Nokia’s high end smartphones are “too expensive” according to the European general manager for devices at international carrier Telefónica. Simon Lee-Smith told Telecoms.com that Nokia’s premium devices are “not yet at the right price point,” adding: “If Nokia wants to sell in volume, they need to bring out devices which are cost-competitive.”
Lee-Smith said Nokia was “beginning to listen” to its carrier customers and that he expected the Finnish vendor to deliver devices in the new year that are “more commercially effective”. He said the problem related to products that have been available for some time, such as the N8 and N9, as well as the recently announced Lumia800, Nokia’s new flagship WP7-based smartphone.
At Nokia World last month Nokia CEO Stephen Elop said that the Lumia 800 would retail for €420, pre-tax and pre-subsidy.
The vendor also used Nokia World to unveil a rejuvenated emerging market proposition based around feature phones heavy on functionality but low on price. “I hope they’re successful with that,” Lee-Smith said. “They need to be able to subsidise their high end smartphones, because they’re too expensive.”

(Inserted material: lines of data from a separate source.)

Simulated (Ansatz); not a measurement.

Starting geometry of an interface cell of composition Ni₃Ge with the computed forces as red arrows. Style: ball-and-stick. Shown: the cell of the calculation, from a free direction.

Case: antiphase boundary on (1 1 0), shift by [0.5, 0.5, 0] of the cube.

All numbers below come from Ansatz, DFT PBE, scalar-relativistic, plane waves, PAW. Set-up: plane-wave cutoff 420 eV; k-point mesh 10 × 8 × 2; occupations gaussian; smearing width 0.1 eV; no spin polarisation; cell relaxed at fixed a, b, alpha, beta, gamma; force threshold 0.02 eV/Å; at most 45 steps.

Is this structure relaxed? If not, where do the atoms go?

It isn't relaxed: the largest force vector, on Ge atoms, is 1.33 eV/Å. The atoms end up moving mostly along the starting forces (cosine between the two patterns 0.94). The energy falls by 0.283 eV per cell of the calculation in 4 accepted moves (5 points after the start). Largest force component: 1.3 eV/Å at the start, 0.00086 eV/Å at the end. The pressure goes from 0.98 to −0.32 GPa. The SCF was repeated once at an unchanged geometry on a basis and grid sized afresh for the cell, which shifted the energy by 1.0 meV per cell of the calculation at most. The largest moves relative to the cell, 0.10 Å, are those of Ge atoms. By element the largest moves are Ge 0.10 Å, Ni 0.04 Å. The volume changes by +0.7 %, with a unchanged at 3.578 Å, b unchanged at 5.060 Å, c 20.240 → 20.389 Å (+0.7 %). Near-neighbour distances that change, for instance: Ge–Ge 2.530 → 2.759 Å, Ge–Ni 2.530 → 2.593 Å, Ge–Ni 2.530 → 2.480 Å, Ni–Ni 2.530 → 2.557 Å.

Device vendors generally have unrealistic expectations of what carriers and consumers will pay for smartphones, Lee-Smith said. “All device manufacturers seem to think that a €400-plus device is the norm. Well, it isn’t. Customers and operators won’t pay that cost for a device which doesn’t differentiate sufficiently.”
Simply improving the specifications of smartphones is not sufficient, he added, saying that operators in general, and Telefónica in particular, won’t pay premiums simply because vendors are delivering phones with bigger screens or higher resolution cameras. “Let’s not let the technology and cost curve ahead of the demand curve,” he said.